RITUAL AND AUTHORITY
- Muayad Alabduljabbar
- Oct 15
- 1 min read
Updated: Nov 19
⭐ Ritual as Social Control
Using Catherine Bell’s theory of ritualization, Game of Thrones presents rituals not as passive ceremonies but as strategic actions that produce, maintain, and contest power. Rituals become tools of hierarchy, purity, and public discipline.
1. Cersei’s Walk of Atonement
This scene draws on medieval Christian penitential traditions where confession and bodily humiliation functioned as technologies of moral correction. The High Sparrow frames the walk as “atonement,” but the political reality is clear:
✔ The ritual reinforces the Faith Militant’s control
✔ It publicizes moral authority
✔ It transforms Cersei’s body into a canvas of shame
✔ The crowd’s participation resembles Durkheim’s collective effervescence
Thus, ritual becomes both spectacle and punishment, revealing how religious institutions manipulate holiness to dominate political structures.

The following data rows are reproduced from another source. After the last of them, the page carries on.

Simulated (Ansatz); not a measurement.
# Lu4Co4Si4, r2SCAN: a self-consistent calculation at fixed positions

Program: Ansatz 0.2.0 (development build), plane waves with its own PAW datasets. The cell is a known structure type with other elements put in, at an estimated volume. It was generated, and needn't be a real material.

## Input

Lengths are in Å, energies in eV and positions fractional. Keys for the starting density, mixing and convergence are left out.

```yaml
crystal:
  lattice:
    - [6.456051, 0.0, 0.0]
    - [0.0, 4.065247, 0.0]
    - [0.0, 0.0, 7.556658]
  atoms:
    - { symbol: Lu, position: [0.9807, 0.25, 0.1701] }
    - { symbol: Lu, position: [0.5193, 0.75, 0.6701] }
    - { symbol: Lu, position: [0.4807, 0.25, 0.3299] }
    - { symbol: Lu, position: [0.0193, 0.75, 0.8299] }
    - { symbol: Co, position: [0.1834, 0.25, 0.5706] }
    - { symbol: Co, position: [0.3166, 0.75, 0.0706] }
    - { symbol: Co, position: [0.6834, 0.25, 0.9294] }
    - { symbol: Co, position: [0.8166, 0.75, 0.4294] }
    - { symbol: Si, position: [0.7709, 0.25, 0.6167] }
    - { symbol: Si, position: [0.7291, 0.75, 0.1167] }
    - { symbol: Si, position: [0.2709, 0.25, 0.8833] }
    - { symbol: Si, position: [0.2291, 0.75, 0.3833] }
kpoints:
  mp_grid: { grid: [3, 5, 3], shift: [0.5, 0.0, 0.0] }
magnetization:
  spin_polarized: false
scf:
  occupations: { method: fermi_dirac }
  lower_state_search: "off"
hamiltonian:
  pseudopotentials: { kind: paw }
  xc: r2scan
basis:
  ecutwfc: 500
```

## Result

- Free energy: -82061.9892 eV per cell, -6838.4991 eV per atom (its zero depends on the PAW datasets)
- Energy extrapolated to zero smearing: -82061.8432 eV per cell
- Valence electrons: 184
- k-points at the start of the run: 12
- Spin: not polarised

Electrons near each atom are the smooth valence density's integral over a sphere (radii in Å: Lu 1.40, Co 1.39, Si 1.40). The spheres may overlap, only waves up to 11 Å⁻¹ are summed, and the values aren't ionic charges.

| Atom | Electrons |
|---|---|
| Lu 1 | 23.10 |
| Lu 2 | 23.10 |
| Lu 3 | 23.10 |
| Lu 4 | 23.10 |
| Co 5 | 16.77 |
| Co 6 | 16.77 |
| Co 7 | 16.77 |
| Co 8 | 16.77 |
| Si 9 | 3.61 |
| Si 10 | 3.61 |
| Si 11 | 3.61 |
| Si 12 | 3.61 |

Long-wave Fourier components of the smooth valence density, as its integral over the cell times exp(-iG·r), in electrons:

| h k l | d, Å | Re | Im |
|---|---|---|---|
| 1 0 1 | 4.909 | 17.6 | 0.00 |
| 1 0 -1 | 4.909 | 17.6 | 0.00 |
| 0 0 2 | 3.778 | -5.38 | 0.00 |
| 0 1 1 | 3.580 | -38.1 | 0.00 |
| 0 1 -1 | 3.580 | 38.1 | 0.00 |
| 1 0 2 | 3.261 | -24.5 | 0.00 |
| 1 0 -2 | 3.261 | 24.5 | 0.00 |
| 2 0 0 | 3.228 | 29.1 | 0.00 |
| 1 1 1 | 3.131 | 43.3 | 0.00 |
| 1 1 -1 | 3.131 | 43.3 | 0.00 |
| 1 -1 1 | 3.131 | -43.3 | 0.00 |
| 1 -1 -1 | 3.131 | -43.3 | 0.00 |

2. Melisandre’s Fire Sacrifices
These rituals engage with themes from real-world religions (atonement theology, purification through fire, prophetic sacrifice). They raise questions important to Religious Studies:
Who determines the boundary between “faith” and “fanaticism”?
How do rituals justify actions that would otherwise be morally unthinkable?
When does sacrifice become sacred, and when does it become murder?
By presenting fire as a purifier and revealer of “truth,” Melisandre’s rituals show how sacred violence functions in mythic narratives, echoing Girard’s theory of scapegoats.
⭐ Ritual and Embodied Power
Across the series, ritual becomes a way to shape bodies, identities, and communities. Whether through:
Anointment of kings
War blessings
Ritual burning
Public confessions
Vows (Night’s Watch, Kingsguard)
Each ritual constructs a social order that characters must navigate — or resist.